Search code examples
pythonwhile-loopmicroservicesdeadlockdocker-container

is there a deadlock in my simple loop code


I have a micro service with a job that needs to happen only if a different server is up. for a few weeks it works great, if the server was down, the micro service sleeps a bit without doing the job (as should) and if the server was up - the job was done. the server is never down for more then a few minutes (for sure! the server is highly monitored), so the job is skipped 2-3 times tops.

Today I entered my Docker Container and noticed in the logs that the job didn't even try to continue for a few weeks now (bad choice not to monitor I know), indicating, I assume that some kind of deadlock happened. I also assume that the problem is with my Exception handling, could use some advice I work alone.

def is_server_healthy():
    url = "url" #correct url for health check path
    try:
        res = requests.get(url)
    except Exception as ex:
        LOGGER.error(f"Can't health check!{ex}")
    finally:
        pass

    return res

def init():
    while True:
        LOGGER.info(f"Sleeping for {SLEEP_TIME} Minutes")
        time.sleep(SLEEP_TIME*ONE_MINUTE)

        res = is_server_healthy()

        if res.status_code == 200:
            my_api.DoJob()
            LOGGER.info(f"Server is: {res.text}")
        else:
            LOGGER.info(f"Server is down... {res.status_code}")

(The names of the variables were changed to simplify the question)

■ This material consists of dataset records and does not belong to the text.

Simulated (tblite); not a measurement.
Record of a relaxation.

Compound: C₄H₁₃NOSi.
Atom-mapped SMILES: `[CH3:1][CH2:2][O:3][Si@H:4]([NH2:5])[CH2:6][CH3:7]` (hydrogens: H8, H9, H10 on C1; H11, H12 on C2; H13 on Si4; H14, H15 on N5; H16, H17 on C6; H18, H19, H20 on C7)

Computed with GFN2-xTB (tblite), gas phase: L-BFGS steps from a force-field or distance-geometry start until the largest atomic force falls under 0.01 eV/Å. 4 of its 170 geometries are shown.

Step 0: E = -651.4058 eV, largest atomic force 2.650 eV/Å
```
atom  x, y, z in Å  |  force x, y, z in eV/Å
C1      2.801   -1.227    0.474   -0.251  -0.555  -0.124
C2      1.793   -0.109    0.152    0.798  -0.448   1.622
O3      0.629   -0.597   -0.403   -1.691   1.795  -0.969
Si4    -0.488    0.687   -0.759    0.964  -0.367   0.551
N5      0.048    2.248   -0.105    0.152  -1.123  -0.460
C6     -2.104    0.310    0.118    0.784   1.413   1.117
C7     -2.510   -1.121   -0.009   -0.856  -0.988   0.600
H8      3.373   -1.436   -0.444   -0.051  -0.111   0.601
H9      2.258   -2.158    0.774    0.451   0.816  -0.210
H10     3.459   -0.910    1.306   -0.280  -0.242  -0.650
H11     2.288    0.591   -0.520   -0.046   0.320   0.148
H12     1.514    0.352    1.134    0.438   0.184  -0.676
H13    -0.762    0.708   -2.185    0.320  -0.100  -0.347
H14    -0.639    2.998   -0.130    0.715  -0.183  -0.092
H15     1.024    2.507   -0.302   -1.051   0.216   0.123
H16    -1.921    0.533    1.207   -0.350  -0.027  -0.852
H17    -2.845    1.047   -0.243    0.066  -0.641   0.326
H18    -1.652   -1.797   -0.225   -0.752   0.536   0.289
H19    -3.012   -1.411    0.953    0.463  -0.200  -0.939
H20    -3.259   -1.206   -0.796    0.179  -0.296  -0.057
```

The health check is simple enough - return "up" if up. anything else considered to be down, so unless status 200 and "up" came back I consider the server to be down.


Solution

  • In case your server is down you get a non-captured error:

    NameError: name 'res' is not defined
    

    Why? See:

    def is_server_healthy():
        url = "don't care"
        try:
            raise Exception()  # simulate fail
        except Exception as ex:
            print(f"Can't health check!{ex}")
        finally:
            pass
    
        return res   ## name is not known ;o)
    
    res = is_server_healthy()
    if res.status_code == 200:   # here, next exception bound to happen
        my_api.DoJob()
        LOGGER.info(f"Server is: {res.text}")
    else:
        LOGGER.info(f"Server is down... {res.status_code}")
    

    Even if you declared the name, it would try to access some attribute thats not there:

    if res.status_code == 200:   # here - object has no attribute 'status_code'   
        my_api.DoJob()
        LOGGER.info(f"Server is: {res.text}")
    else:
        LOGGER.info(f"Server is down... {res.status_code}")
    

    would try to access a member thats simply not there => Exception, and process gone.


    You are probably better off using some system-specific way to call your script once every minute (Cron Jobs, Task Scheduler) then idling in a while True: with sleep.